The decades of hand-wringing, lawfare, partisan and bipartisan moralizing over “torture”, and the ever-present drumbeat of criticism for the Bush administration, have all boiled down to this. Osama bin Laden is dead, killed by an American special forces assault team.
As for all of that talk about terrorists having rights, even Constitutional rights, and attempts to apply our criminal law to the battlefield, it was all meaningless. And despite having a cadre of anti-military leftists in the White House, our system worked.
During the campaign for the presidency, for example, then Senator Obama conflated crimes on US soil committed by people who were US residents with those captured on the battlefield overseas:
A terrorist is a civilian who commits a crime against other civilians to further a political agenda. Motivations, unlike the simple facts of injuries sustained or property damage done, must be determined at trial, and there is no way to judge motive ahead of time. So domestic terrorists must of course be tried in our civilian criminal court system, or at least arraigned there. To say otherwise is to open too wide the door to abuse.
Terrorists caught on the battlefield or nabbed overseas, on the other hand, should be treated as we used to treat pirates: on the consent of two officers, relieved of their heartbeats.
But that was not the stated policy of the Obama Administration. Rather, even those captured on the battlefield are mirandized, to be held over for criminal trial. For all of the talk about extending the rights of American citizens to foreign nationals caught violating the law of war, Osama Bin Laden was presumed guilty of 9/11, having been long ago convicted in the court of public opinion.

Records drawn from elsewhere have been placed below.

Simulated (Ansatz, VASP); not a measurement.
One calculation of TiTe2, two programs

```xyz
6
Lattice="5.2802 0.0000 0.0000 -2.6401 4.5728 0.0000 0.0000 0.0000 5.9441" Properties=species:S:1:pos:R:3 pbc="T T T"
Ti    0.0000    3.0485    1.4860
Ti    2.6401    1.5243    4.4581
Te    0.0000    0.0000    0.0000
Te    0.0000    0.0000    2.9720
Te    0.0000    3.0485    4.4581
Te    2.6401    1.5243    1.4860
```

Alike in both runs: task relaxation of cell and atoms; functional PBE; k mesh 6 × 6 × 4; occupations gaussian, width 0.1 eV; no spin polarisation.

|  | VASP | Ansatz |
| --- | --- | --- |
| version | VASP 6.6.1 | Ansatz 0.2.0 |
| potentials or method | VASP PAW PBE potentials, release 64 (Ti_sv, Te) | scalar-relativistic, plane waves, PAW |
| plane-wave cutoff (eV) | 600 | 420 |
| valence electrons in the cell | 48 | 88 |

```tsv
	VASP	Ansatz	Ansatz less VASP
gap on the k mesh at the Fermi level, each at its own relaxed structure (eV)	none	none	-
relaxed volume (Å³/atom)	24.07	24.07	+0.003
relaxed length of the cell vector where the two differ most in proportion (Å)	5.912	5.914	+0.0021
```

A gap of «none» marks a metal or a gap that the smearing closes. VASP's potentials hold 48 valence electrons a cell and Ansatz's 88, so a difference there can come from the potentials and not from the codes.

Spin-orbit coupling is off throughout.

We recall that this has been the policy for a while. Eric Holder predicted last year that Bin Laden would be a battlefield casualty, saying
You’re talking about a hypothetical that will never occur. The reality is we will be reading Miranda rights to the corpse of Osama bin Laden. He will never appear in an American courtroom.
It turns out he was right. When the time came for the final assault on the bin Laden compound, everyone who was anyone gathered to watch the video feed, missing only the popcorn.
So let us not kid ourselves: it was a hit. We hunted him down at considerable cost in blood an treasure, and we shot him.
So when the United Nations Council on Human Rights investigates President Nobel, er Obama for war crimes, and they will, we should recognize that his guilt is ours.
And flip them the bird.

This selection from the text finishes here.